Finally, is the concept of evil ever useful in explaining why people do the bad things they do? This is doubtful, for two closely related reasons. The first is that, as we have seen, the concept admits of no single, simple or uncontested analysis. It would be dogmatic to claim that such-and-such is the quintessential feature belonging to all those persons, acts and states of affairs that we bring under it (though, as we have also seen, that has not stopped philosophers proffering such claims). “Evil” does not distinguish a unitary motive for doing harm and certainly not some impulse of pure diabolism; moreover, the existence of several contrasting conceptions of evil poses a risk of serious confusion where evil is cited in an explanatory role.
The second reason is that describing someone or something as evil says nothing that cannot be better expressed in more precise and illuminating language. Inga Clendinnen, in her book on the Holocaust, has remarked in rejecting the appeal to evil in the explanation of Nazi atrocities that such appeal is usually “of no use whatsoever in teasing out why people act as they do” (Clendinnen 1999: 88). Calling a deed, an agent, an event, or a state of affairs “evil” is no substitute for articulating the particular psychological, sociological, historical or situational factors that are at work; and those factors in their turn will require explanation. What causes a person to enjoy inflicting pain on others, or to wish to destroy the meaningfulness of their lives or the basis of their self-respect? Why do some agents suffer from the serious cognitive deficiencies to which Garrard alludes, being blind to the reasons against performing certain harmful acts? How is it that prolonged exposure to negative ideological messages sometimes induces such insensitivity even in relatively intelligent and kindly people? Even where we can explain a case of moral blindness, we will still not fully understand the agent’s evildoing until we have identified the positive motives that impel him to act in the absence of the usual restraints. In short, evil is usually the explanandum, not the explanans.

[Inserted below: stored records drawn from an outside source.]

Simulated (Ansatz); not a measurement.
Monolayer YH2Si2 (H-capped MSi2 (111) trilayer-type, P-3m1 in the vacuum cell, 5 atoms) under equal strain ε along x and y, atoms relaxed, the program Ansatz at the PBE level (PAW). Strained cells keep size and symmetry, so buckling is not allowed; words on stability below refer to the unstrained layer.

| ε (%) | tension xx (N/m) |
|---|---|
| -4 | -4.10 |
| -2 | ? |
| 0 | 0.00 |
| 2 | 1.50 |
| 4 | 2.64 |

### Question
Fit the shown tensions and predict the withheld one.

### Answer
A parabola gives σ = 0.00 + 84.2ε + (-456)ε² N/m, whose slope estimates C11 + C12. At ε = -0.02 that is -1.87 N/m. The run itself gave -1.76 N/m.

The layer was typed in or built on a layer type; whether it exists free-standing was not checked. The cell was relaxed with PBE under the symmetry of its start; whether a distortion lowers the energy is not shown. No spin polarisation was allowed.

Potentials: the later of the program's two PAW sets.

Appealing to evil for an explanation of atrocious or horrifying acts may be mischievous as well as misleading where it is associated with a flawed conception of “a world of simple binary oppositions of Good and Evil” (Bernstein 2005: 50). Many politicians in recent years have played on the dark, if vague, resonances that the term “evil” sets off in many minds, trusting that once people have docketed the enemy as evil, they will feel they know all they need to know to justify his destruction. Thus pseudo-explanation replaces genuine explanation, throttling all but the most superficial reflection and reducing those whom it takes in to a level of thoughtless acceptance of the state or party line indistinguishable from Eichmann’s. (Eichmann himself believed that the Jews were evil.) Small wonder that some philosophers and political commentators have suggested that we should jettison the language of evil altogether. But there is no necessity to take that drastic step and discard a mode of discourse that is at least as old as the Bible, provided that we employ it with due discretion and sensitivity to its ambiguities and limitations.